That begs the question though: What salary are you going to take from the S corporation?
Now, this is where things get complicated. If the salary is too low, the IRS hammers you with payroll tax penalties. If the salary is too high, you cheat yourself of tax savings.
To see how complicated salary planning for an S corporation can be, let’s take look at a real tax court case involving a CPA practice run by a single owner. In this case, the S corporation’s net earnings for the year were $246,000. How much salary should the owner of this S corporation take?
1. $20,000 (that’s what one owner actually took)
2. $246,000 (the law is going to make the owner take all the earnings as salary)
3. $176,000 (that’s the average earnings from corporations like this one)
4. $91,000 (this is the salary that would be paid to a high-level staff person enhanced by the additional billing rate percentage of a partner).
The correct answer is $91,000.
In a case involving a CPA running his own practice, the IRS expert actually agreed that a salary of $91,000 was reasonable compensation. He did this by consulting the Management of an Accounting Practice (MAP) survey that is conducted by the American Institute of Certified Public Accountants.
The MAP survey showed that owner-employees like the CPA in this example would receive approximately $176,000 annually in combined compensation and return on investment.

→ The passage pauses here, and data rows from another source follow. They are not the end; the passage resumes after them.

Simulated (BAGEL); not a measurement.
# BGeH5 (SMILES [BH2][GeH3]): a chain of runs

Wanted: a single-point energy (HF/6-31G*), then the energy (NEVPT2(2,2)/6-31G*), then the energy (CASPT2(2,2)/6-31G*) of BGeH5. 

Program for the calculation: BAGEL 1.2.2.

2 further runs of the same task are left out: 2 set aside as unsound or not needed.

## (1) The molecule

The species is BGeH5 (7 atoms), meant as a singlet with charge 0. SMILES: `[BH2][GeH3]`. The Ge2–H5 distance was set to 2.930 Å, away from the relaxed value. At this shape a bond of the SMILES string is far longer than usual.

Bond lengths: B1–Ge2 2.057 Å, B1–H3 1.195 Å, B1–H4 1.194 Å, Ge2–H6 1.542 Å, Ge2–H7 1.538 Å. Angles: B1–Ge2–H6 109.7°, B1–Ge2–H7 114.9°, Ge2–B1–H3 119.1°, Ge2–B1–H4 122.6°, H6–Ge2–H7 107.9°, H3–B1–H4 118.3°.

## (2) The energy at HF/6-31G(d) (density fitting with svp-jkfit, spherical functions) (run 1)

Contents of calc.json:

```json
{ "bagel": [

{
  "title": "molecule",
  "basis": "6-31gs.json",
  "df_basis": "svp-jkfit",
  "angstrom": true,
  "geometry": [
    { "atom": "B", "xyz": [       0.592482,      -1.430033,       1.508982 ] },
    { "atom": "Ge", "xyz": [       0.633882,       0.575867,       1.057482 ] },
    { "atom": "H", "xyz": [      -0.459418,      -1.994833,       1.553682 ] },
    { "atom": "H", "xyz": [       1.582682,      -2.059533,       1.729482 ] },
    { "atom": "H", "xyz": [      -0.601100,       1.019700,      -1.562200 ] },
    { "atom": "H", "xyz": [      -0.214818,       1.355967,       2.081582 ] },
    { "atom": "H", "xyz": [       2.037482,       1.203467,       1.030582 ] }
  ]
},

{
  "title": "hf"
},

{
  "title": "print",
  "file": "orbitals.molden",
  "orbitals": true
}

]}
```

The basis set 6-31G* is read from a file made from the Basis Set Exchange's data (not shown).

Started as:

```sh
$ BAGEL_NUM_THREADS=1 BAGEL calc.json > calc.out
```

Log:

To determine the salary portion, the IRS expert found that a director (an employee with no ownership interest) would earn $70,000 a year. Since owners billed at rates 33 percent higher than directors, the IRS expert took the $70,000 and enhanced it by 33 percent and then made a couple of other minor adjustments to arrive at the $91,000 salary.
This example shows that the S corporation provides salary planning opportunities that allow owners to minimize their payroll taxes. The key, however, is to keep good evidence of why your salary, as low as it might be, is considered a reasonable salary.